Promise Not To Change Will Is Enforceable–Trust Also Fails


Arch and Emily Tucker were a married couple living in Colorado in 1962. That year, they both signed new wills, though Emily’s will could not be found decades later when problems arose. Arch’s will, though, included language reflecting an agreement between the two of them not change their wills. After noting that Emily’s will was similar, Arch’s will provided:

“…the contents and provisions of the said two Last Wills and Testaments shall not be changed and altered by one spouse without the full written knowledge and approval of the other spouse.”

Arch died in 1982, and Emily had his will admitted to probate. Other than a $2,500 bequest to his daughter from a prior marriage, his will left everything to Emily. At the time of his death, however, all of his property was held in joint tenancy with Emily, and so she received everything despite what the will provided.

In the years after Arch’s death, Emily apparently decided that she did not want her estate to go to the family members named in Arch’s (and her) 1962 will. Just two years after Arch’s death, Emily signed a living trust and transferred most of her assets to the trust’s name.

Emily’s new trust provided that upon her death everything would be distributed to a friend, Charles Glenn, and his wife Jean. In 1989 she also signed a new will, leaving her entire estate to the Glenns and naming Charles Glenn as her Personal Representative.

Emily Tucker died in 1994. Her estate (including both probate assets and the holdings in the living trust) was worth about $2.6 million. Charles Glenn submitted her will to probate, and indicated that he intended to distribute the trust assets according to its terms.

Arch and Emily Tucker’s family objected. They filed a court action alleging that Emily was bound by her agreement with Arch, and that she did not have the authority to either make a new will or to transfer her assets into her living trust. They sought to force Charles Glenn to return the entire estate to the family members.

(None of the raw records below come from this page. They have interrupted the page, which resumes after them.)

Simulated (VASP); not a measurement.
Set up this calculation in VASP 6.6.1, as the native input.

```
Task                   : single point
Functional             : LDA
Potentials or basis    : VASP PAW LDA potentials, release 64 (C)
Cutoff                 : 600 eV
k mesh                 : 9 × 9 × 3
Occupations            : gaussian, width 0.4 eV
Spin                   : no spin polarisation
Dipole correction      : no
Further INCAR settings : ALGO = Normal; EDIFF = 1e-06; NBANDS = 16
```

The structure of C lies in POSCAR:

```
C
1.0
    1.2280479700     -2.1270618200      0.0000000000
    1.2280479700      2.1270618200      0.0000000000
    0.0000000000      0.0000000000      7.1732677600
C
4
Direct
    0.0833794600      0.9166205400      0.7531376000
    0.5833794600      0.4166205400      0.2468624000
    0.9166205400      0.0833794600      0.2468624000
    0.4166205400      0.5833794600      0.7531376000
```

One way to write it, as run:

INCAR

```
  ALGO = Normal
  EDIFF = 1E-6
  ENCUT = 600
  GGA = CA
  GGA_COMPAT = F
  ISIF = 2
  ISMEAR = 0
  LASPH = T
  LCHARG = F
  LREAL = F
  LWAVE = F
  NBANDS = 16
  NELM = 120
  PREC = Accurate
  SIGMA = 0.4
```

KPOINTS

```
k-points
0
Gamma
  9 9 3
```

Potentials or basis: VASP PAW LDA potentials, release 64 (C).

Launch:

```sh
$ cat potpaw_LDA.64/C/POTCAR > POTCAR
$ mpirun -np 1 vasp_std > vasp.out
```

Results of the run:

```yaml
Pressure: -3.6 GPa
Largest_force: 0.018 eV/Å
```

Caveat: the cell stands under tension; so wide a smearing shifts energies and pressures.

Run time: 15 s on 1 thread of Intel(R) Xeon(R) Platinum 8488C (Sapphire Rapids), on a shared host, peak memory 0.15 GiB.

Although Emily Glenn’s 1962 will was apparently lost, a Colorado jury found that it had been executed, and that it must have contained provisions essentially identical to Arch’s will. The jury agreed with family members that Emily could not negate her agreement with Arch (to leave her entire estate to family members) by simply transferring assets into a living trust. The Glenns appealed the ruling ordering them to return all Emily’s assets.

The Colorado Court of Appeals agreed with the jury (and the family). Colorado law (which is very much like Arizona law in this regard) permits two people to agree not to change their wills without one another’s consent, and Emily and Arch had such an agreement. To allow Emily to sidestep that agreement by transferring her assets to a living trust, the Court ruled, would be to defeat the purpose of the agreement.

The Court did note that Emily would have had the power to make “reasonable” gifts during her lifetime. She would also have had the right to use the funds for her own living expenses. But, the Court of Appeals ruled, she did not have the authority to “transfer the bulk of the estate in a way contrary to the terms of the agreement embodied in the mutual will.” Murphy v. Glenn, March 5, 1998.

Colorado, like most states, permits two people to agree that they will make a will, or that they will not make a will, or that they will not change an existing will. As in most states, Colorado requires that the agreement be written, and it must meet the requirements of a will itself. Those requirements may call for two (or more) witnesses and specific language to make the agreement effective. Once the rules are met, however, neither party is free to change the outcome after the first party dies.